Marc Chagall (1887-1985)
VAT rate of 5% is payable on hammer price and at 1… Read more
Marc Chagall (1887-1985)

Les musiciens du mariage

Details
Marc Chagall (1887-1985)
Les musiciens du mariage
signed 'Marc Chagall' (lower left)
gouache and watercolour on paper
27¾ x 21¼ in. (70.6 x 54 cm.)
Executed circa 1928
Provenance
Dr Roland Ziegler, Basel, by whom acquired from the artist.
Jacqueline Ziegler-Simon, Basel, by descent from the above in 1962.
Georgette D. Ziegler, Basel, by descent from the above in 1974.
A gift from the above to the present owner in 1997.
Special notice
VAT rate of 5% is payable on hammer price and at 15% on the buyer's premium

Lot Essay

This work is sold with a photo-certificate from the Comité Chagall.

Musicians dancing in the streets of Chagall's native town Vitebsk is one of the artist's many childhood memories which he revived throughout his oeuvre. In Les musiciens du mariage, Chagall draws most of the viewer's attention to the central violinist with the blue jacket, recalling Chagall's emblematic works depicting the violinist as the main figure, such as in Le Violoniste of 1911-1913 (Meyer, p. 198; Stedelijk Museum, Amsterdam) and Le Violoniste Vert of 1923-1924 (Meyer, p. 295, Salomon R. Guggenheim Museum, New York).

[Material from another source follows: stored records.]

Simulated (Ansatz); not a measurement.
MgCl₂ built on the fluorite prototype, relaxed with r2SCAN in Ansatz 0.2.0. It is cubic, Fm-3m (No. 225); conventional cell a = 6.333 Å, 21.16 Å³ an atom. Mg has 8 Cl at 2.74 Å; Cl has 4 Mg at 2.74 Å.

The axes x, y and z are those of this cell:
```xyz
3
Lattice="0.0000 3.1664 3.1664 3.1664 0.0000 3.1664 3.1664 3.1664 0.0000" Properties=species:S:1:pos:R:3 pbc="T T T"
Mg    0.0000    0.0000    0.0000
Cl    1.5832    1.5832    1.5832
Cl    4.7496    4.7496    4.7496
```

In the Jewish world of White Russia, the violinist was a significant figure who played his music in any circumstances, both at weddings and funerals, in taverns and in the streets. In this drawing, the central violinist leads his fellow musicians to perform for a wedding, discretely depicted in the background of the gouache. The matrimonial couple, another Chagallesque leit motiv, symbolises peace, happiness and tenderness, which is celebrated here by music and embodied through the vibrant touches of gem-like colours of the composition.

Already in 1911, Chagall had explored a similar theme in his painting La noce (Centre Georges Pompidou, Paris; fig. 1), and later placed it at the centre of his monumental project for the Jewish Theatre in Moscow of 1920, depicting a frieze of the nuptial ceremony flanked with four panels showing the allegorical figures of Music, Theatre, Dance and Literature. The recurring theme of weddings celebrated through music finds its roots in Hassidism, which Chagall knew well having been brought up in a Hassidic family in Vitebsk. One of the main Hassidic beliefs was that the movement of the body could lead to the movement of the soul, and therefore dancing could allow Man to communicate more easily with God.

In Les musicians du marriage, it seems that even animals are invited to the celebration of the matrimonial union: the hybrid figure, half-goat, half-human, appears to join in to the performance in the foreground. Chagall promotes not only the violonist's transcendent power through music, but also the almost magical effect of music breaking through the boundaries between the animal and the human worlds.

(fig. 1) Chagall, La Noce, 1911. Centre Georges Pompidou, Musée national d'art moderne, Paris.